As best as I remember, Thanksgiving was *always* celebrated at my grandparent's farm.  We would drive over during the morning, and my brothers and I would spend the morning playing with our out-of-state cousins who were staying with our grandparents, while the adults visited and finished preparing dinner.  When the weather was nice (and sometimes even when it wasn't), we would play soccer or football on the side lawn, or tag in the hayloft of the barn.  We might go for a hike in the woods, or explore along the creek across the road.  It was often chilly, and sometimes there was snow, but we always tried to play outdoors, if only because there really wasn't all that much room inside the house.  If the weather was really bad, we might play some made up game upstairs and in the stairwell.

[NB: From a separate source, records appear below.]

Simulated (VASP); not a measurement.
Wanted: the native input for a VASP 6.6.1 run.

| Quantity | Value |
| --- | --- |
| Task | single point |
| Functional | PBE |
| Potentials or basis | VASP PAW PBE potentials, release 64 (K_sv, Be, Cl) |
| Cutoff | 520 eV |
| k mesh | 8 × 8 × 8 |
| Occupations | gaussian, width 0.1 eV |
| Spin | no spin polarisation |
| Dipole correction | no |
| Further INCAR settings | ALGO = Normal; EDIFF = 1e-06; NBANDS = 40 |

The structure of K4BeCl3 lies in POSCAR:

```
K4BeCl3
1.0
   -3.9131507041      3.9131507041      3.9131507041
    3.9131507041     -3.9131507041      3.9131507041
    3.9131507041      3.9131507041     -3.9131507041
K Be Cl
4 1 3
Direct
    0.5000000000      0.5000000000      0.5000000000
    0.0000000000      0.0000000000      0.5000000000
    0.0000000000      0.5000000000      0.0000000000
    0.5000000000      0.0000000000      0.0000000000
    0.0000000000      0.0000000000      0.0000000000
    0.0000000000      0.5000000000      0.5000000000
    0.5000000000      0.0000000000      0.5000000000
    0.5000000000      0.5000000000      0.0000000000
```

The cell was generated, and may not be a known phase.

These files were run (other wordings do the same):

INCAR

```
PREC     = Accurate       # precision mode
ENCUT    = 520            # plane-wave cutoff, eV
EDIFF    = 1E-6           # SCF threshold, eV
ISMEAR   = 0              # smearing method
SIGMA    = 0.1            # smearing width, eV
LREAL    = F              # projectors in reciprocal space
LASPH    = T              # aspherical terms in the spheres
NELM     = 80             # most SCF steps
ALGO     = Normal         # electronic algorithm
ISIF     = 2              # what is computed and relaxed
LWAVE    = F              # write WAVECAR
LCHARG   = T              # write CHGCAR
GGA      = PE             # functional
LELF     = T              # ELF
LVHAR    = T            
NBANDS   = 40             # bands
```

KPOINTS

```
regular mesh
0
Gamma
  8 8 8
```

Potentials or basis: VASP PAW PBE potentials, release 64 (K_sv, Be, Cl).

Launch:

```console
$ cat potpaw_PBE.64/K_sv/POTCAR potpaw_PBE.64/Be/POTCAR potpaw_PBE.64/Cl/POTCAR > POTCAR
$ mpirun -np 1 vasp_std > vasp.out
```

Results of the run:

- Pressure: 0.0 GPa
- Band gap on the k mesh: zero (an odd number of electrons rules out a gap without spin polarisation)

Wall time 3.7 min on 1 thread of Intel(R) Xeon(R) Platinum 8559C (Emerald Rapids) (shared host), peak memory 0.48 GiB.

Dinner was a huge feast.  My grandfather would lay a sheet of plywood over the pool table, which would then be covered with tableclothes, and then set for dinner.  Most years, it would be my cousins and their parents, my brothers and me and our parents, my grandparents, and at least a couple of my grandmother's brothers, who lived just up the road.  That meant that there were at least a dozen people seated around the table, and some years we might squeeze in as many as 18.  The meal itself was the traditional Thanksgiving dinner: Roast turkey, with stuffing, mashed potatoes and gravy.  Squash, corn, cranberry sauce and bread also graced the table, along with plates of pickles, olives, carrot and celery sticks.  The adults drank wine and the kids all drank fresh apple cider, which we probably had pressed out in the barn just a couple of weeks earlier. For dessert, there was a selection of pies: apple, pumpkin, lemon mirangue, mincemeat.  Anyone who walked away from that table still hungry wasn't putting in an effort!

After dinner, my brothers, cousins, and I would go back outside to play until dark.  In the evening, we would gather around the kitchen table to play games.  Sometimes we played cards, but there was a whole range of other games that made appearances over the years: Aggravation, Pit, Pictionary.  There was conversation and laughter, and eventually, some of us would be hungry enough to make a sandwich from the leftovers.  Inevitably, the day would eventually draw to an end, and we would have to head home.  But those Thanksgiving days linger in my memory as some of the best memories of my childhood.